City officials of Vietnam's capital Hanoi and Formula 1 announced Wednesday that there will be a Grand Prix held on the city's streets starting in April of 2020.
The planned route for the circuit is 5.565 kilometers (3.46 miles) in length and features 22 corners, taken counterclockwise. It features a 1.5-kilometer (4,921-foot) back straight, which dwarfs even the 4,100-foot bridge section of the proposed Miami Grand Prix route, and is more than 1,000 feet longer than the lengthiest straight on the 2018 calendar—Baku's pit straight is just over 3,900 feet.

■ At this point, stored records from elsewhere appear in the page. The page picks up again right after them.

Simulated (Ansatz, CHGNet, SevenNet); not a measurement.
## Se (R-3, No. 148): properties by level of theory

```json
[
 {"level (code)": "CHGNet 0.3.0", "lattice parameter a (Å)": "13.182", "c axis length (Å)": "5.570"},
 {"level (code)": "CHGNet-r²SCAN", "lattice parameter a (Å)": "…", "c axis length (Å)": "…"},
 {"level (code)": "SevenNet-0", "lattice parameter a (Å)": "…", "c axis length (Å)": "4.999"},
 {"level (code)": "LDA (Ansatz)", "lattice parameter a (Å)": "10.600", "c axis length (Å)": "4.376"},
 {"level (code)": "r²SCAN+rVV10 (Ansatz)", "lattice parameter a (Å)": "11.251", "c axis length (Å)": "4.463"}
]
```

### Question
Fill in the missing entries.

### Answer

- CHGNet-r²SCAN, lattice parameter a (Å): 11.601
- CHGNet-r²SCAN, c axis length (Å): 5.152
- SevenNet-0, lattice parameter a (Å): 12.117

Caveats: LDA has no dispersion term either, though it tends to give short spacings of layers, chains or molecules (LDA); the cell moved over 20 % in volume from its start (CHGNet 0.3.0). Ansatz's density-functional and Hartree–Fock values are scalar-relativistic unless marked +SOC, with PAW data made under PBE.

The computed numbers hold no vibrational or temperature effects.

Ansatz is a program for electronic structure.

Officials predict trap speeds of 335 kilometers per hour (208 miles per hour) on the straight, which will make it a prime place for overtaking given the FIA's plan to power-up Drag Reduction Systems with the 2019 aero regulations. Its smaller, but still lengthy 675-meter (2,215-foot) pit straight and an 800-meter (2,625-foot) tertiary straight between the two will also be areas likely to feature heavy overtaking.
A fourth straight of unspecified but still considerable length sits between the backstretch and a flowing third sector, which was inspired by both the Monaco and Japanese Grand Prix circuits. It will feed back into Sector 1 and the pits, which are unusual in that their entrance skips both the first and last corners, similar to the Singapore Grand Prix. Instead, the pits will exit into the looping Turn 2, reminiscent of the Russian Grand Prix's long Turn 4. The lesser impact that pit stops will have on lap times could encourage multi-stop strategies, increasing the race's unpredictability.
Similar to the Azerbaijan Grand Prix, the Vietnamese Grand Prix will force teams to compromise their car setup. Its fast-flowing third sector, slow technical corners, and tremendous straights each require differing car setups to achieve maximum pace and could promote repeated overtake battles among similarly quick cars.
Hanoi's appeal to F1 fans likely won't just be down to its track—which could rapidly become a fan favorite like Baku—but also because of the city's sights, culture, and history.
"We are proud to be hosting the Formula 1 Vietnamese Grand Prix, and showcasing the city of Hanoi to the world with its special combination of ancient and modern beauty from 2020," said city chairman Nguyen Duc Chung. "It's a further demonstration of Vietnam’s ability, as one of the fastest growing economies in the world to host events on a global scale and attract tourism to the country. It provides an opportunity for inward investment to Vietnam and importantly to bring the exciting wheel to wheel racing of Formula 1 to the people of Vietnam."
Nguyen Viet Quang, spokesperson for race promoter Vingroup, touted the race's potential economic impact, which he says could add local jobs, force improved infrastructure, and draw attention to the city as a venue for international events. Additionally, it could help Vingroup promote VinFast, Vietnam's first domestic automaker.
"Since we became involved in this sport in 2017, we have talked about developing new destination cities to broaden the appeal of Formula 1 and the Vietnamese Grand Prix is a realization of that ambition," added Liberty Media CEO Chase Carey. "We are thrilled to be here in Hanoi, one of the most exciting cities in the world right now with such a rich history and an incredible future ahead of it. This is the perfect formula for Grand Prix racing and I look forward to this becoming a real highlight of the F1 calendar."